When the day comes to close the book on 2020, only a few topics will have had to fight for narrative control. But if there’s one thread worth taking forward from this otherwise shitty year, it’s that black lives matter and abuses of power should be held to account.
Of course, one might argue these are both topics increasingly in danger of being relegated to little more than subplot with everything else being thrown at us. So as a vital reminder of their importance (and a painful reminder that some things never change), Steve McQueen’s Mangrove really couldn’t come at a better time.
Set against a sumptuously detailed backdrop of 1970s Notting Hill, Mangrove introduces us to a vibrant local community populated largely by the West Indian immigrants who found a home there from the late 1940s onwards. On the face of it, this community of families, friends, political activists and local independent businesses is a thriving and happy one, but one that also lives under the suspicious and malevolent gaze of the Metropolitan Police Force.

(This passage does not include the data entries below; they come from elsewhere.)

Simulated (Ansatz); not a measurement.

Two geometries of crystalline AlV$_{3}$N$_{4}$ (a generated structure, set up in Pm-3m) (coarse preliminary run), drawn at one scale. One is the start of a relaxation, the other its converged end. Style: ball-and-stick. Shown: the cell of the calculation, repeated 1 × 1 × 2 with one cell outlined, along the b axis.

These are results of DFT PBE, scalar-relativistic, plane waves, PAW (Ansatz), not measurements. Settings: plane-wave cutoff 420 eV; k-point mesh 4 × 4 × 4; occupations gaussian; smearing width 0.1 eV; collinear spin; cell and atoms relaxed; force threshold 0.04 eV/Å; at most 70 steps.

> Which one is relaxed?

From the film’s opening sequence, where we walk alongside Frank Crichlow (Shaun Parkes) as he makes his way through the neighbourhood into the Mangrove restaurant which sits at its heart, it’s visually very easy to fall in love with. However, as you’d expect from the director of Hunger, Shame and 12 Years a Slave, it’s not long before McQueen rips away the romance, with the introduction of Police Constable Pulley (Sam Spruell) – a man happy to make his feelings known about the district’s residents.
Pulley, backed by his simpering protege PC Dixon (Joseph Quinn), wage war on Crichlow’s restaurant believing it to be a hive for drugs and illegal gambling. A few uncomfortable conversations about Crichlow’s past and why the restaurant ‘doesn’t sell English food’ ensue, but save for these – and one particular comment about ‘coming over here and sleeping with our women’ – there’s very little to explain why Pulley and his colleagues carry all this hate. And yes, maybe this isn’t the film to explore white male fragility or the social factors behind such deeply entrenched racism in that era, but the sense that Pulley is ‘the baddie’ and this should be enough… does render him a bit one dimensional, even cartoonish.
That said, the film that Mangrove is and does intend to be, is as affecting as it is visually entrancing. Parkes is excellent as Frank Crichlow and, whether acting as defacto community leader or frustrated businessman, gets plenty of opportunity to both simmer and boil over at the hatred and injustice that confronts him every day. Likewise, Letitia Wright is mesmerising as Altheia Jones-LeCointe, the smart, bold and irrepressible leader of the British Black Panthers, but the biggest surprise for me was Malachi Kirby as Darcus Howe, a figure of popular culture I was familiar with, but apparently knew little about. Physically of course, there’s an incredible likeness between Kirby and Howe that’s difficult to ignore, but what makes the performance work so well has more to do with his sheer commitment. Not unlike the character of Howe himself, when Kirby enters the room, you look up. When he speaks, you listen.
For fans of McQueen (of which I count myself one) that trademark skill of knowing exactly when to let the camera hang a little longer than it might need to is thankfully present. And, whether illustrating chaos via the gentle rock of an upturned colander following a police raid on the restaurant, or frustration through the impotent protestations of an innocent man thrown into a court cell, it’s as compelling as ever. However it’s during the climactic court scene where McQueen’s creative watermark finds the most emotional impact; choosing to ignore the wider cast as the court decision is read, and focusing instead on every emotion running across Crichlow’s face. A thoroughly arresting moment in a film which isn’t exactly short of them.